7.7. All technical data, especially information on dimensions, have been thoroughly compiled. They comply with the current state of the art at the time of publication. Changes might result from necessary technical amendments. Liability for damages caused by wrong dimensions is expressly denied. Production-related deviations in measures, contents, weights, thicknesses and colours are permissible within the scope of normal industry tolerances. All published and distributed technical data, explanations and instructions concerning conditions of use and installation, are to be observed by the customer.

7.8. Mere signs of wear, such as the reduced performance of batteries and battery packs, etc., which are typically the result of normal wear and tear and correspond to the age and/or service life of the goods, shall not be considered a defect entitling to the exercise of warranty rights.  

8. Advice

8.1. If application-oriented advice by Bohle GmbH staff is required, this advice always complies with the current state of the art. The advice will be given by qualified Bohle GmbH staff or authorised partners observing the principles of proper execution of work. The selection of the appointed employees and service partners is reserved to Bohle GmbH.

8.2. A guarantee of successful performance is not given – unless agreed otherwise in writing – as the successful performance depends on different factors which are usually not verifiable through application-oriented advice. The advice does not exempt the customer from testing the suitability of the product for the intended purposes and processes.

9. Liability

9.1. Unless agreed otherwise in these GTC, Bohle GmbH shall only be liable for damages caused by Bohle GmbH, their legal representatives or agents in case of intent and blatant gross negligence.

9.2. The liability of Bohle GmbH shall be explicitly excluded in cases of slight negligence and simple gross negligence. This shall in particular also apply to the liability of Bohle GmbH for property damage, pure financial loss, positive damage, lost profit, indirect/third-party damage, consequential damage, as well as loss of savings, loss of interest and damage resulting from third-party claims against the customer.

9.3. The liability of Bohle GmbH for damage arising from injury to life, body and health of the customer/a third party shall remain unaffected of the above-mentioned liability limitations.

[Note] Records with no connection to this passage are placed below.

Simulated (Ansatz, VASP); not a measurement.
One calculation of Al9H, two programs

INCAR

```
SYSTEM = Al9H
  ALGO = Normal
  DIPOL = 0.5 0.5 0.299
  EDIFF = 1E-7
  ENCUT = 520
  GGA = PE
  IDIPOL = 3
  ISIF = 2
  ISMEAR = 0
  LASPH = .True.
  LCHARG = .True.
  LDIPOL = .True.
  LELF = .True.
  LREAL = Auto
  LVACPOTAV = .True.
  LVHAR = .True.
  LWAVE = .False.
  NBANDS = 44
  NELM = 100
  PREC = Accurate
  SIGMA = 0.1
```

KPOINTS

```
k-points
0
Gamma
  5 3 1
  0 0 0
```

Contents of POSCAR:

9.4. The limitations of liability resulting from section 9 shall also apply in case of breaches of duty by or in favour of persons whose default Bohle GmbH are responsible for according to legal stipulations. They shall not apply to Bohle GmbH for claims of the customer according to the Product Liability Act. Any claims for compensation of customers or third parties on Bohle GmbH from the title of product liability shall be excluded – as far as legally permissible.

10. Retention of Title

10.1. Bohle GmbH retain title of the delivered goods until complete fulfilment of all present and future obligations resulting from the contract and a current business relationship (secured claims) with the customer.

10.2. The customer is entitled to sell goods subject to retention of title within the course of ordinary business; however, the customer hereby assigns to Bohle GmbH in advance any claim to the amount of the invoice total (including value added tax) which the customer may have against their clients or third parties; irrespective of whether the goods subject to retention of title were resold without or after processing. The customer shall be obliged in case of resale to place a note in their books or on their invoices clearly and unambiguously stating the assignment of the claim. The customer shall remain entitled to collect this claim even after assignment. The authorisation of Bohle GmbH to collect the debts themselves, shall remain unaffected thereof. However, they undertake not to collect the claims as long as the customer or a third party authorised by the customer meets their payment obligations, is not in default of payment, no insolvency proceedings are instituted over their assets, or payments are suspended. In this case, the customer shall be obliged to disclose to Bohle GmbH the receivables assigned and their debtors, provide all information required for collection, surrender associated documentation and notify the debtors (third parties) about the assignment.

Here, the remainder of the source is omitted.